Manuel (and others):
Just curious: what part of your cross-TU analysis is blocked on this? We’ve been doing some forms of cross-TU static analysis without modules without any problems (apart from parsing time, obviously
The short version:
We want to do sound static analysis on chunks of programs that are larger than single TUs, but smaller than the entire program. Our particular analysis involves inference, but the issues are pretty much the same for many static analyses.
The long version for those who have both time and interest:
To be sure we’re all on the same page, I’ll start with background that you probably all know. Performing sound inference on source code requires at least the following properties:
1: a known starting point for the properties being inferred.
2: complete (enough) access to the code on which the inference will be performed.
3: proof that the inference algorithm can consider (close enough to) all paths that may-reach the code on which the inference will be performed.
The conceptually easy—but pragmatically difficult—way to meet conditions 2 and 3 is to just analyze the entire program. When feasible, this approach lets you elide the parenthesized parts of those statements.
Some key real-world challenges for this approach include:
B: Libraries. Few projects have access to all of the source code for all of the libraries they use. What with proprietary operating systems, proprietary libraries, and so on, this is often a real stumbling block.
C: Libraries. Library authors who wish to analyze their own code fundamentally cannot have access to “the entire program.” After all, much of the client code for their library hasn’t been written yet.
D: Program size. Committing to whole-program analysis essentially guarantees that the analysis will be slow, because whole programs (including all required libraries) tend to be very large. Developers generally want to get actionable results in a timely manner.

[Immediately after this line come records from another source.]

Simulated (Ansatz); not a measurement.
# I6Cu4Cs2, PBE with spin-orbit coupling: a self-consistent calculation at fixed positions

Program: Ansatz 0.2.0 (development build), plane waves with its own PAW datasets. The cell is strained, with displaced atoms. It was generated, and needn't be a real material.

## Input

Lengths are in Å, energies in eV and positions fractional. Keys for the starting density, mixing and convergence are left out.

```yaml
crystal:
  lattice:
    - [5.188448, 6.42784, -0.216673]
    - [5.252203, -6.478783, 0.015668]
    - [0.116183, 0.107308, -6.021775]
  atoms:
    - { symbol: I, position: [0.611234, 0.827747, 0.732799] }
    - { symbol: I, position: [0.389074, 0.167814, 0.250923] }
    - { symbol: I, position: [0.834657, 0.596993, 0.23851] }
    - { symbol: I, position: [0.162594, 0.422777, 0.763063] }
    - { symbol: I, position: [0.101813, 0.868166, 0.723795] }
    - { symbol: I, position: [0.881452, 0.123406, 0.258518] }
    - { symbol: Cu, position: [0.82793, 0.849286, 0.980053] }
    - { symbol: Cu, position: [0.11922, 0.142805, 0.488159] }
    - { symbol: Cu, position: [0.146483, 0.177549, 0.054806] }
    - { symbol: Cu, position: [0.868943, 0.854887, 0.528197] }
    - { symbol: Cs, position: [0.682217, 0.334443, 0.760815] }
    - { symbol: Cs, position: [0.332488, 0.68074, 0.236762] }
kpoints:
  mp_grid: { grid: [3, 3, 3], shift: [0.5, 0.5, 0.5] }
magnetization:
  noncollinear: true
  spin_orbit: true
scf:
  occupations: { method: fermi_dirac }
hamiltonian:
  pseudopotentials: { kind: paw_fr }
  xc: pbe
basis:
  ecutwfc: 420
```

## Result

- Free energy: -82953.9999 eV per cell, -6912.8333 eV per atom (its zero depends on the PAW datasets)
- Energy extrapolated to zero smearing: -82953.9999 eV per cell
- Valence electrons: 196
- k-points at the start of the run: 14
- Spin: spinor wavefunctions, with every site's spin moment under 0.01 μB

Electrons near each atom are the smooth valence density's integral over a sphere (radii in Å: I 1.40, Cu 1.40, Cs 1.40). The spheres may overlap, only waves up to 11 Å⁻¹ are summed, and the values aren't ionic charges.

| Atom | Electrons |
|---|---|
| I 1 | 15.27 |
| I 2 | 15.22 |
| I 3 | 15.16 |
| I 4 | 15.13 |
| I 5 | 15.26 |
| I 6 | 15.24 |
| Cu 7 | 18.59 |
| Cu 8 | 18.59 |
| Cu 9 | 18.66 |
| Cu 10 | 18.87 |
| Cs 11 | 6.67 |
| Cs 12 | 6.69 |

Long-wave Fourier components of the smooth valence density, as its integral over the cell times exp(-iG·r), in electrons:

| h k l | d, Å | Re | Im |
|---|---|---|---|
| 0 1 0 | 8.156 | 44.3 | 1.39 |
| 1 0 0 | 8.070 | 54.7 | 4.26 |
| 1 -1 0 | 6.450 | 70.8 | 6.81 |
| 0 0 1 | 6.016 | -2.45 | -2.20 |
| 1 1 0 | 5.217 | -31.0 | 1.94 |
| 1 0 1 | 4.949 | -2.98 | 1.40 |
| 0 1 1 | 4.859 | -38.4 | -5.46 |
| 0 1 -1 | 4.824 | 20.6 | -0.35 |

So static analysis developers who desire real-world impact generally fall back on divide-and-conquer approaches. We can meet the necessary requirements for sound inference across partial programs when we:
1: Know exactly what constitutes the interface between the chunk we’re analyzing and the rest of the program. Most important for inference is the interface this chunk exports to the rest of the program. Of course, knowing the interfaces exported by other program chunks that are visible to the chunk under analysis helps too, by letting us process only the interfaces while skipping the implementations. Modules provide this today (or close enough).
2: Place analysis starting point information at those interface points. For some analyses, this could be information that’s already in the source code; for others, this could be annotations. In any case, the starting point information must be treated as analysis cut points, so we can depend on it from inside the program chunk and enforce it from the outside. Modules (plus source code annotations when needed) provide this today as well.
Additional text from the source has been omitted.